Sunday, May 20, 2007

Mirror, Mirror

Robert Novak brings us this item in which we learn that the Republican leadership is still reluctant to come to terms with the real reasons that they were handed such a stunning defeat in November. Criticism is always difficult to hear, but that does not make it less important. Author Frank Luntz has a new book out, "Words That Work", but you would never know it by looking at the stultified Republican leadership. It took a petition with over thirty thousand signature just to get them to notice that most of the base of the party didn't want to cut and run from Iraq or a resolution that demoralized the troops. Frankly I think we are in for a long drought, unless we are lucky enough to get a serious Republican leader elected to the White House in the next election. The Republicans in the congress certainly are not learning much about why the lost or what they need to do in order to be winners again.

"The Republican Party that lost those historic elections was a tired, cranky shell of the articulate reformist, forward-thinking movement that was swept into office in 1994 on a wave of positive change," Luntz wrote. He went on to say that the Republicans of 2006 "were an ethical morass, more interested in protecting their jobs than protecting the people they served. The 1994 Republicans came to 'revolutionize' Washington. Washington won."

Except for momentary defection to independent candidate Ross Perot in 1992, Luntz has been a Republican operative who has counseled Newt Gingrich, Rudy Giuliani and Trent Lott. But he often has worked for the media, making comments too harsh for the ears of reclusive Republicans. He has clashed frequently with Rep. John Boehner, the current Republican leader of the House who stifled ethics legislation last year when he was still majority leader.

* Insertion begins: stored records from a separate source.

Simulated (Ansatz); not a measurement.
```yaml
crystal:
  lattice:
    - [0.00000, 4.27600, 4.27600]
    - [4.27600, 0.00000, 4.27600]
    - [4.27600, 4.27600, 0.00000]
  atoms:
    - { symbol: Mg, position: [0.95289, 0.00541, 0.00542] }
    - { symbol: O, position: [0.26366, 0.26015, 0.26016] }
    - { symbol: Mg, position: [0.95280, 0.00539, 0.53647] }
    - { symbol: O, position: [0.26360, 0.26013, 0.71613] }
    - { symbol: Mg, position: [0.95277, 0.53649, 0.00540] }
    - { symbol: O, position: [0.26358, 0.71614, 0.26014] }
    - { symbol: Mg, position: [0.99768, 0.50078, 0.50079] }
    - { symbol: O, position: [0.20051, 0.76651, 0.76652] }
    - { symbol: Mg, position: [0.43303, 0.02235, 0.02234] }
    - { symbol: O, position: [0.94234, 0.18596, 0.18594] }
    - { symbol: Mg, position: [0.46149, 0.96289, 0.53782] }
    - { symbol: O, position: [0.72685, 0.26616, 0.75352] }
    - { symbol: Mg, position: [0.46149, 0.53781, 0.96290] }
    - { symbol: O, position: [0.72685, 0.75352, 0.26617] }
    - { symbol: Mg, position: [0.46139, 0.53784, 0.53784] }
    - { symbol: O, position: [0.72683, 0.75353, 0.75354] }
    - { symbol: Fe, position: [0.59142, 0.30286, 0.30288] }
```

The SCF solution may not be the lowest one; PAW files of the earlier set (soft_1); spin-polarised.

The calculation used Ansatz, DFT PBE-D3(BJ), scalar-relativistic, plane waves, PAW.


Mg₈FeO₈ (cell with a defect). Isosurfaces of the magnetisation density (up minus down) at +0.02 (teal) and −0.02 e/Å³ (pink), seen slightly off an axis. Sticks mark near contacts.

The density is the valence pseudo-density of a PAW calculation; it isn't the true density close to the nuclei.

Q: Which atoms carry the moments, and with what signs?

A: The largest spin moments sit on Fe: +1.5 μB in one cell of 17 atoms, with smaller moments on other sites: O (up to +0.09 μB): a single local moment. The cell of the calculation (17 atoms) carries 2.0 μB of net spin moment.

Boehner, elected chairman of the House Republican Conference when the party took control in 1995, tried then to keep Luntz from addressing closed-door meetings but was overruled by Speaker Gingrich. When Luntz in October 2005 publicly warned of rejection by voters in 2006, he was forced to deliver an abject apology before he could speak at a retreat of House Republicans held at the Library of Congress. After seven straight years on the program, Luntz was kept off last week's 2007 session at Cambridge, Md., by Boehner.